With her pale green Fila warm-up suit, monogrammed gold earrings and Louis Vuitton handbag, Shereka White is, acccording to her classmates, the best dresser in her class at Potomac High School in Oxon Hill. It is a title that the 16-year-old junior wears proudly and one that does not come cheap.

To send her daughter back to school in style, Shereka's mother spent $1,000 on such must-haves as Calvin Klein acid-washed jeans, Guess? denim miniskirt and Nike tennis shoes. Even so, there were a few things she had to do without.

"I love clothes and I like to have expensive things," Shereka said matter-of-factly. "The more something costs, the more I want it. I sulk and cry until I get it."

Such demonstrations are not unusual. Many young people today are under unprecedented pressure to dress in the latest styles and seem to go to new extremes for the sake of what's chic, according to educators, retail store workers and the children themselves. The money for wardrobes, sometimes thousands of dollars a year, the students said, come from earnings from jobs, their parents -- and sometimes drug sales. In some schools, teen-age drug dealers are the fashion leaders, setting pricey trends that have all the longevity of a Top 10 record album.

Classmates who don't invest that kind of money in clothes or who buy designer imitations, students said, are often called names such as " 'bama," someone who lacks sophistication, or even worse, they're called "off-brands." At the other extreme, clothes consciousness has led to violence as students fight over $95 sunglasses and designer sweatshirts.

At a few public elementary schools in Baltimore and the District, principals are trying to control the situation by requiring students to wear simple uniforms to school. While the idea has not yet caught on in the suburbs or at the junior high or high school levels, where the fascination with fashion is the most intense, several administrators said they believe uniforms would be beneficial.

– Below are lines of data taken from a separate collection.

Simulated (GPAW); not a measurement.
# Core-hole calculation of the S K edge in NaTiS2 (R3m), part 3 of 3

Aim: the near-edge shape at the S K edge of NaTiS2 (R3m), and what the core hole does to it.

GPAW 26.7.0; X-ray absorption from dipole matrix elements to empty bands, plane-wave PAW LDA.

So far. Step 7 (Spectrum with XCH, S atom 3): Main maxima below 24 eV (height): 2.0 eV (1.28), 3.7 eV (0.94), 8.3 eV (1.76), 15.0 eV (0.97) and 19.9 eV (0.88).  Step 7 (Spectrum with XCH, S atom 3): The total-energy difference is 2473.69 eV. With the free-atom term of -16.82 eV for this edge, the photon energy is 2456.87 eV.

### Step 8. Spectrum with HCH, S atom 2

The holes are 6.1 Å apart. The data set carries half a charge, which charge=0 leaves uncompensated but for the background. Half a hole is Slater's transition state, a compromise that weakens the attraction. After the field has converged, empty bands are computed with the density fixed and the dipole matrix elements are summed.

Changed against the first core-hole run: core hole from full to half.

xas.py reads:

Sizing each other up in hallways and parking lots last week during the opening days of school, thousands of Washington area junior high and high school students silently preached the latest fashion gospel from T-shirts and pants pockets: Polo and Bugle Boy are hot, Izod and Jordache are not. Adidas is okay, but Mistral and Le Coq Sportif are better.

"I don't finish school shopping until the end of the school year," said Monica Griffin, 17, a senior at Coolidge High School in the Brightwood section of northwest Washington, who estimated that she spends between $4,000 and $5,000 a year on her wardrobe, including Gucci sweatsuits, Gortex jackets and suede suits from Raleigh's-items that cost upward of $200 each.

"Kids are influenced by their peers and in turn put the pressure on their parents to dress them in a certain manner," said Leonard A. Upson, principal at Roosevelt High School in a working-class section of northwest Washington. "When the parents cannot afford to, they feel like they are not being the kind of parents they should be and make all sort of sacrifices. I know of situations where parents take on second jobs so they can command the kind of salary to buy their kids the designer whatever."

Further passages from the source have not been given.